US book initiative boost for pupils

AN AMERICAN teacher has donated about 16000 books to schools around East London since 2009.

Joanne Guzzi started thinking of helping underprivileged schools in the area after her first visit to East London and in particular, schools in the area.

“In 2008 I came to learn about the legacy of apartheid when I visited the country. I went back to the US but could not forget what I had seen – the idea of one book in a class of 48 made me want to come and give back,” she said.

KIND GESTURE: American teacher Joanne Guzzi, far right, donated 2600 books to New Generation Primary recently. The donation went hand-in-hand with the Masibumbane Development Organisation’s reading programme to encourage reading at primary schools in the region. At the handing over occasion was school principal Cecil Peters, left, and Nomfundiso Rafuza from Masibumbane Picture: BERNIE NEL

Last month the Good Samaritan brought along with her 2600 books for the New Generation Primary School in Egoli Township, as part of the Open Books Open Minds (OBOM) programme.

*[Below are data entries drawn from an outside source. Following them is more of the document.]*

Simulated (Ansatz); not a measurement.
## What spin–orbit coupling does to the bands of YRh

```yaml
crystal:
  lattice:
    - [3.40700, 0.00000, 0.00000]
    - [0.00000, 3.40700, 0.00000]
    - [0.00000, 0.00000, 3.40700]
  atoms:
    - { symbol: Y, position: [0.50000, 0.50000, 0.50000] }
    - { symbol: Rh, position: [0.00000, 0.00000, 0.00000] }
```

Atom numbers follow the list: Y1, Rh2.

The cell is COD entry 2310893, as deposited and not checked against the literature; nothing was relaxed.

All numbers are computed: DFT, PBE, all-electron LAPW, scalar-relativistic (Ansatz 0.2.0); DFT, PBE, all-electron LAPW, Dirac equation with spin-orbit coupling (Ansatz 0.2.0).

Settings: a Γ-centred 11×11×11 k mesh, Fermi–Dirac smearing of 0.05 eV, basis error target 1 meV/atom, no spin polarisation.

OBOM trains teachers how to encourage reading and guides them as to the different styles of how to develop a love for reading in children.

Six years ago a South Africa Partners project, Masibumbane Development Organisation was launched and, since then, the book donation has gone through the organisation. One of their programmes is the OBOM.

The school that Guzzi teaches at, John D Runkle School in Massachusetts has a book trading programme, where pupils are able swap books. She said she jumped at the idea of starting a Kids to Kids book drive in 2009 to get pupils from her school to donate books to needy kids in South Africa.

They also raise funds and buy books to be donated in SA.

Guzzi has been to East London regularly since 2008, each time with a new consignment of books for a different needy school to utilise.

She first came to South Africa through the South Africa Partners, an organisation that “works to build capacity and to strengthen the health and education infrastructure within South Africa”.

South Africa Partners seeks to build mutually beneficial partnerships between the United States and South Africa to promote universal access to quality healthcare and education.

Guzzi said: “We donate to a different school every year, rotating between the schools”.

The American teacher said that she went back to Brookline, Massachusetts, every year and informed pupils of the school the books were donated to.

Masibumbane’s Nomfundiso Rafuza says they “deal with education from the cradle to college”.

New Generation pupils are overjoyed with their new reading material

“We initially started the [book donation] project at AW Barnes, Parkside and Pefferville primary schools but decided to expand it this year and this is why we’re at New Generation. It has been very interesting to see what it does for teachers and learners. It helps teachers and empowers learners.

“The reading project is developing learners through their engagement; they are sharing and engaging more in class now and this is growth. Improving reading for pupils helps them cope later in the education system by laying the foundation now,” Rafuza said.

A mentor/coach of the Open Book Open Mind programme, Ruth Dela Rosa, said that teachers really appreciated their work. “We don’t just give workshops to teachers but also do follow-ups afterwards – and they love this,” Dela Rosa said.

New Generation teacher Kathy Theron said the project was “really encouraging co-operative learning”.

“It improves critical thinking and we love the interaction with the learners,” said the Grade 6 teacher who has been on OBOM training.

School principal Cecil Peters was very thankful for the donation and OBOM.

“It works like a bomb, OBOM. Teachers say that [English] second language learners talk more in class now and are not shy of how they speak anymore. I would like to thank all involved for bringing this programme to our school,” Peters said.